Re: Insulating metal AC lines

Posted: Thu Jun 23, 2022 7:53 pm
by maddog2020
The larger line was available from 928intl and was in almost new condition. The other line was not available from Porsche and another Porsche salvage ruined 2 of the non rear air lines removing them and shipping them. I ended up buying the one I have from a place on eBay from Germany. Most of the S4 and later cars in the US have rear air so they are hard to come by. Knowing what I know now, I would just take the ones off the car and have them patched. They are made from aluminum and have some sort of grey anodizing on them. You will have to cut off the part of the lines that go under the car if you want to get them out of the car with an engine in place. Not a problem since you plan to have them patched. I would remove all of the t that goes to the rear and have someone weld or braise on a small round piece to patch the pipe. I would not just put a cap on a section of the T as that would provide a place for foreign debris to collect and you’d never get it out.

Re: Insulating metal AC lines

Posted: Thu Jun 23, 2022 7:55 pm
by maddog2020
I also found that it is a bad idea to insulate this as it is a return line, and by insulating it you could cause the Freon to “slug” the compressor and cause more problems than you solve.

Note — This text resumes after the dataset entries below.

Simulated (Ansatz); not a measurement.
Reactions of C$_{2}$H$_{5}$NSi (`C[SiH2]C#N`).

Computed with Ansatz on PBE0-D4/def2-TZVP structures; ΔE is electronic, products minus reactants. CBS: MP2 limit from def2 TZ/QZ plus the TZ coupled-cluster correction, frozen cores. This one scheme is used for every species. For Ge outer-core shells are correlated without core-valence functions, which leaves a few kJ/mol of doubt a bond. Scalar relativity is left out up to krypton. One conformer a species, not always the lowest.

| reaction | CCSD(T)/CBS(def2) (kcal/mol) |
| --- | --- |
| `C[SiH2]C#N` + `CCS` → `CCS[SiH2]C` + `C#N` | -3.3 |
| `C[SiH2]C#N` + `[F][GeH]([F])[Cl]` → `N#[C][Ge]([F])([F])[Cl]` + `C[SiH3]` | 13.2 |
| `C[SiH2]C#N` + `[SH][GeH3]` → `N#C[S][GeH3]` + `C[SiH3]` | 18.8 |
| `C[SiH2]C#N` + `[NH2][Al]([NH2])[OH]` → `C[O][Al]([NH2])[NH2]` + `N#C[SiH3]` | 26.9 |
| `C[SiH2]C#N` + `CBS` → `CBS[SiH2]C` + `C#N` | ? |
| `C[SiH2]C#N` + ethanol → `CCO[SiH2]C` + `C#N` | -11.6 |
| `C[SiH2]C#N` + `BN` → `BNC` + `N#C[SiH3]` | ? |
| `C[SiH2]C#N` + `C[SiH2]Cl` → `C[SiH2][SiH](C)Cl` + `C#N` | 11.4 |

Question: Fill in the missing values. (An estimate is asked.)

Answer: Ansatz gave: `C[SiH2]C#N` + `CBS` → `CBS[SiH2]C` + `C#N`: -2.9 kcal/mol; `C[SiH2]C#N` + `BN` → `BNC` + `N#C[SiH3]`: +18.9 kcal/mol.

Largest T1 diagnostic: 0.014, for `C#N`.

Re: Insulating metal AC lines

Posted: Thu Jun 23, 2022 9:50 pm
by worf
maddog2020 wrote: Thu Jun 23, 2022 7:53 pm You will have to ...
Dude, I removed my rear A/C 15 years ago. I have my own methods for doing that with the OE lines. One, reversible, method I've done to a few clients' 928s with leaking rear evaps.

I have new front-only A/C lines in storage that I'll put in when the motor's out for its '35-year' maintenance.

Image

Re: Insulating metal AC lines

Posted: Thu Jun 23, 2022 10:07 pm
by worf
maddog2020 wrote: Thu Jun 23, 2022 7:55 pm I also found that it is a bad idea to insulate this as it is a return line, and by insulating it you could cause the Freon to “slug” the compressor and cause more problems than you solve.
Hmmm...

https://www.engineeringtoolbox.com/dich ... d_972.html

A healthy ND 10PA20 or 6E171 low side pressure is 1.5(-ish) to 2 BAR. Seems like it operates right on the saturation pressure line anyway.

But, no matter, if anecdotes exist that insulating the return line is potentially a bad thing then it should be approached with more thought.

In any case, the 928 is condenser limited.

Re: Insulating metal AC lines

Posted: Thu Jun 23, 2022 10:54 pm
by maddog2020
got the condenser, engine bay and under car lines removed this evening. drained almost 8 ounces from the lines which ironically is the required amount of oil for a new compressor. it was foul smelling but clear and clean, so that was good. I'm convinced that this rear air design is why 928's eat compressors. if you don't run the rear air every time you run the front air, oil can and does pool in those lower lines. removing the rear air eliminates 10 different places the system can leak from. I'll have to remove my rear seat delete again to get the rear evaporator out.

Re: Insulating metal AC lines

Posted: Tue Jun 28, 2022 2:41 pm
by worf
Sterling, replacement insulation for the fuel cooler (and the high-pressure line that goes "around" the radiator) can be found at any good hardware store. Go to where the 'normal' hard Styrofoam-type pipe insulation is stocked and you should find the the "squishy" EPDM-type foam for high-temp lines too. Two different sizes needed if you're doing both the cooler and high-pressure line. (New factory line I have has it already.)
maddog2020 wrote: Thu Jun 23, 2022 10:54 pm I'm convinced that this rear air design is why 928's eat compressors. if you don't run the rear air every time you run the front air, oil can and does pool in those lower lines.
Pooling of the oil in the under-car lines is one factor. However, I think a bigger factor is "topping off" the refrigerant charge without adding oil.

I have seen that phenomenon reflected in numerous service record histories. It's especially visible in since-new factory-r-134a GTS histories where the charge leaked out every 2 to 3 years. What you see is two top-offs and then a compressor replacement.
maddog2020 wrote: Thu Jun 23, 2022 10:54 pm removing the rear air eliminates 10 different places the system can leak from. I'll have to remove my rear seat delete again to get the rear evaporator out.
4 under-car o-rings
2 valve o-rings
4 expansion valve o-rings
1 valve
1 expansion valve
1 evaporator
2 hoses

15 places for it to leak.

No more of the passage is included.